LANSING — A right to farm is just that — a right by farmers and non-farmers to have “a fair and science-based review of farm practices to prevent conflict.”
Those words from Matt Kapp Tuesday during the Lansing Legislative Seminar aim to proactively address any potential problems encountered by Michigan farmers with neighboring landowners, including the filing of nuisance claims pertaining to odors, noise and visual clutter.
According to Kapp, government relations specialist for the Michigan Farm Bureau, local governments are “restricted from telling farmers how to farm.”
“Today, agriculture is facing a lot of different threats,” Kapp said. “There is a threat of low-commodity prices, rising input costs (and) rising farm rental land values… but we’re talking about a different threat that agriculture is facing and that’s our right to farm in the state of Michigan.”
Michigan adopted the Right to Farm Act in 1981 to deny nuisance lawsuits against farmers, Kapp said, adding that the act includes preempting local zoning authority and governments “from telling farmers how to farm.”
Today, Michigan farmers often abide by Generally Accepted Agricultural and Management Practices (GAAMP) — or farm-management practices — which help eliminate some hurdles for farmers.
“All 50 states have some form of Right to Farm law,” Kapp said. “The Right to Farm laws do different things. We have one of the best ones in Michigan. … From the agricultural side, we talk a lot about the Right to Farm Act providing protection for farmers, but I would argue the act also provides protection for non-farmers because it establishes a formal complaint process.

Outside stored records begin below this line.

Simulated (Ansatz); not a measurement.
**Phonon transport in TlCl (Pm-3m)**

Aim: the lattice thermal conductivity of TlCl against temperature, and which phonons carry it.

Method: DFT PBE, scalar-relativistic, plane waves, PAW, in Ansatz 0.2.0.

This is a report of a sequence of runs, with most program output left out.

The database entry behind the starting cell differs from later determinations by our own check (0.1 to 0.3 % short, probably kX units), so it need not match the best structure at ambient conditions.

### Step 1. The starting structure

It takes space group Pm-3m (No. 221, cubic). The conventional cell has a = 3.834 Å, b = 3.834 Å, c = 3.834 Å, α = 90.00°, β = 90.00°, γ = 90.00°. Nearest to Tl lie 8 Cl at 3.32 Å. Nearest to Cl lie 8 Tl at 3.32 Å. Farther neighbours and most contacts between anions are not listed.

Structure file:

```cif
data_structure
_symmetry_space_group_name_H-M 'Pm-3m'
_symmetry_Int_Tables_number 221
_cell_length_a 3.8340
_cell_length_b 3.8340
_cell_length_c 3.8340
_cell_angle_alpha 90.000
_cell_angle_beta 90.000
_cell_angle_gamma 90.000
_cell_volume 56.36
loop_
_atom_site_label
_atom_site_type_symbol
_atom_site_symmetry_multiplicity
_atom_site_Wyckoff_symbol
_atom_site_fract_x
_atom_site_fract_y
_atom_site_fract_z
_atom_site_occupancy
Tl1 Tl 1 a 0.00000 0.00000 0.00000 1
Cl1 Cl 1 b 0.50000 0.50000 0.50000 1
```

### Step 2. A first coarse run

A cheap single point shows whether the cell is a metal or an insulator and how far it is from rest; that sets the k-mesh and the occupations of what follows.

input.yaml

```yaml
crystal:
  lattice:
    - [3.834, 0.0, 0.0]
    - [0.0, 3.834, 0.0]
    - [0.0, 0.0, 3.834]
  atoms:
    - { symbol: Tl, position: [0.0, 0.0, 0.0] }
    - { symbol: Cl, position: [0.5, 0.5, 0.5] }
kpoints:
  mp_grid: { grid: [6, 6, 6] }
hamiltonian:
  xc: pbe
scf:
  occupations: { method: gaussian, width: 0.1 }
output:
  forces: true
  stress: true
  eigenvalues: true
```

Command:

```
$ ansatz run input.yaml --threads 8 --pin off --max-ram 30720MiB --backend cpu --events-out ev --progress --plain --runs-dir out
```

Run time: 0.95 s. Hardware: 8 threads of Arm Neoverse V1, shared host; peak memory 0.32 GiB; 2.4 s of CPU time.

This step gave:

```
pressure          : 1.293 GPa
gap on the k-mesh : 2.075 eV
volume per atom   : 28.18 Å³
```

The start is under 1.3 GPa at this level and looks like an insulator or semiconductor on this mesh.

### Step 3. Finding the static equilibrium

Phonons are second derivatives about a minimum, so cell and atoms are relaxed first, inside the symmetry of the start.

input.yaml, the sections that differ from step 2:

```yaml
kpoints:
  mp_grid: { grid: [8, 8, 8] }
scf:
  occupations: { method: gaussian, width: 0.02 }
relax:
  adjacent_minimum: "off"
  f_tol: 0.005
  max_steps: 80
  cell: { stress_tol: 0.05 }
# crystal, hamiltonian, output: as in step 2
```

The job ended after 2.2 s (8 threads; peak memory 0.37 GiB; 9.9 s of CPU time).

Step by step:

“Anyone, by the Right to Farm law, has a right to file a complaint against a farm.”
Kapp said if a non-farmer files a complaint, the Michigan Department of Agriculture and Rural Development will respond in seven business days. According to Kapp, there are some elements the Right to Farm Act cannot protect, such as water permits, certain agri-tourism activities and labor housing.
However, Michigan’s version of the law is a “role model for the whole country,” he said.
While states like North Carolina are experiencing a “current threat” to its Right to Farm Act — which recently found a number of hog farms liable of being a nuisance to “neighboring landowners” — Michigan’s “act is stronger,” Kapp said.
“Right to Farm is a proactive program,” he said. “If you are conforming to all of the GAAMPs, including siting GAAMPs for new and expanding livestock facilities, then you are going to be fine; you’re going to get nuisance protection in the court of law. Michigan Farm Bureau is a big supporter of the MAEAP program. … One of the great components of MAEAP is if you are MAEAP-verified, you’re conforming to all of the GAAMPs.”
In Michigan, Kapp said farmers in Edwards Township (Ogemaw County) “were successful at confronting an illegal ordinance.” However, despite efforts from Calhoun County Farm Bureau officials, an illegal ordinance was approved in Leroy Township.
“The two ordinances attempt to tell farmers how to farm which is a clear violation of the Right to Farm Act,” Kapp added. “Farmers must either address concerns with the township or challenge ordinances in the court of the law or the ordinances will stay on the books.
“The Michigan Right to Farm Act has worked very well for nearly 40 years and has been affirmed by the court of law.”